An Approach to Modeling Safety

J.W. Duane, J. Gozon and F.C. Hadipriono

Department of Civil and Environmental Engineering and Geodetic Science, The Ohio State University, Columbus, Ohio, United States of America

Full Bibliographic Reference for this paper
J.W. Duane, J. Gozon, F.C. Hadipriono, "An Approach to Modeling Safety", in B.H.V. Topping, C.A. Mota Soares, (Editors), "Proceedings of the Fourth International Conference on Engineering Computational Technology", Civil-Comp Press, Stirlingshire, UK, Paper 35, 2004. doi:10.4203/ccp.80.35
Keywords: safety, intelligence, enabling causes, triggering events, safety procedures or devices, fault tree, fuzzy logic, fuzzy sets.

Summary
Throughout the lifecycle of a constructed facility, safety issues constantly change as the facility is designed, constructed, put into service, and years later, as it finally is taken out of service by being deconstructed or demolished. Attention given to safety at its very conception is crucial to the safety performance throughout the lifecycle of the facility. Project stakeholders have the largest influence on safety in the conceptualization phase where their values influence the resources devoted to safety. Furthermore, the influence of stake holders decreases throughout the facility's lifecycle. Once the commitment to safety is made during the conceptualization phase, it is essential to "design in" safety.

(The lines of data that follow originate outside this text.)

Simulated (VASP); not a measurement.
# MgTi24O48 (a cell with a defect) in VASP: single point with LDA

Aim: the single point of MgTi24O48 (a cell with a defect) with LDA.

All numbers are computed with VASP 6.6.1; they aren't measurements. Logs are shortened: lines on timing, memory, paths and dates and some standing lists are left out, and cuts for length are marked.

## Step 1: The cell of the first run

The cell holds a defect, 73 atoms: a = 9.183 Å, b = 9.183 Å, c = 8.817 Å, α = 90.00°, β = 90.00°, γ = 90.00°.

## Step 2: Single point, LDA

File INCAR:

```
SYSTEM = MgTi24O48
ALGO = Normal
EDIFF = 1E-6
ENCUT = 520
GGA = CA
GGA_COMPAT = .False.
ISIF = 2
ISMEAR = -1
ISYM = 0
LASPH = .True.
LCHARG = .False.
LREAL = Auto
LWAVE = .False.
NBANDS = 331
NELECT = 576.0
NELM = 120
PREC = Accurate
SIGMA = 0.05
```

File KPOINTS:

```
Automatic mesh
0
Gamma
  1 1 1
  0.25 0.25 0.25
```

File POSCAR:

The clients of safety and safety considerations change throughout a facility's lifecycle. In the construction phase, the facility is not structurally complete; presenting many opportunities for structural instability, caused by the ever changing forces that structural elements exert upon each other as the form of the building progresses. As the structure nears completion, demobilization commences, occupants begin to move in, and the need for safety transitions as the building transitions. This phase presents its own unique safety challenges, for example zone overlap as workers pass through areas of the structure that are in use and occupants are exposed to construction hazards. During the service life of the building, safety of both the structure and the occupants is tied to effective maintenance. The level of safety for occupants is a synthesis of design, maintenance, and managerial effort. At the end of the facility's lifecycle, deconstruction or demolition pose another set of safety challenges. In the case of deconstruction, and even to some extent, in the case of demolition, safety at the end of the building's life is linked to decisions made during when the building is conceived and later designed.

Although safety concerns change during the lifecycle of a constructed facility, the basic relationships among factors affecting safety remain constant. Figure 1 shows that safety can be modeled as the interaction of three elements; enabling causes, triggering events and safety Procedures Or Devices (POD)s.

Enabling causes are often referred to as safety hazards that include sites without signs or fences to prevent public access, structurally unsound temporary structures such as scaffolding and equipment parked on sloping surfaces. By definition, enabling events are inside the realm of project control or internal to the structure. The enabling cause illustrated in Figure 1 is that of a backhoe parked on a sloping surface.

Figure 1: Framework for the safety model.

Triggering events set a failure chain leading to injury into action. Such an event is illustrated by the rainstorm in Figure 1 that causes the sloping surface where the backhoe is parked to become slippery. Once the soil fails or the coefficient of static friction decreases to the point where the frictional forces can not longer counteract the gravitational force of the backhoe along the slope, the backhoe begins to slide down the surface. By definition, triggering events such as severe weather are outside the realm of project control.

Safety PODs come into play in two ways. The first type of safety POD can be used prevent accidents from occurring. A safety checklist that requires parking and storage of equipment on level surfaces is an example of a POD that prevents accidents from happening. A second type of safety POD mitigates damages as do evacuation plans. Some safety PODs function to both keep workers out of harm's way and to mitigate damages.

This paper describes a fault tree model for safety based on enabling causes, triggering events and safety PODs. It demonstrates how enabling causes, triggering events and safety PODs can be modeled using an example of crane failure. The fault tree presented in the paper is based on binary logic. A key feature of this model is the introduction of a new gate to represent the action of safety PODs. The model can be used to calculate outcome probabilities in much the same way as probability of the top undesired event are computed in conventional fault trees that do not model safety PODs.

The model can be used to achieve the desired level of safety by evaluating the possible outcomes of various configurations of safety elements. "What if?" scenarios can be generated to determine the effect of reducing or eliminating different enabling causes. They also can be used to evaluate the action of PODs on enabling causes and triggering events and to identify PODs that could be effective in increasing the level of site safety.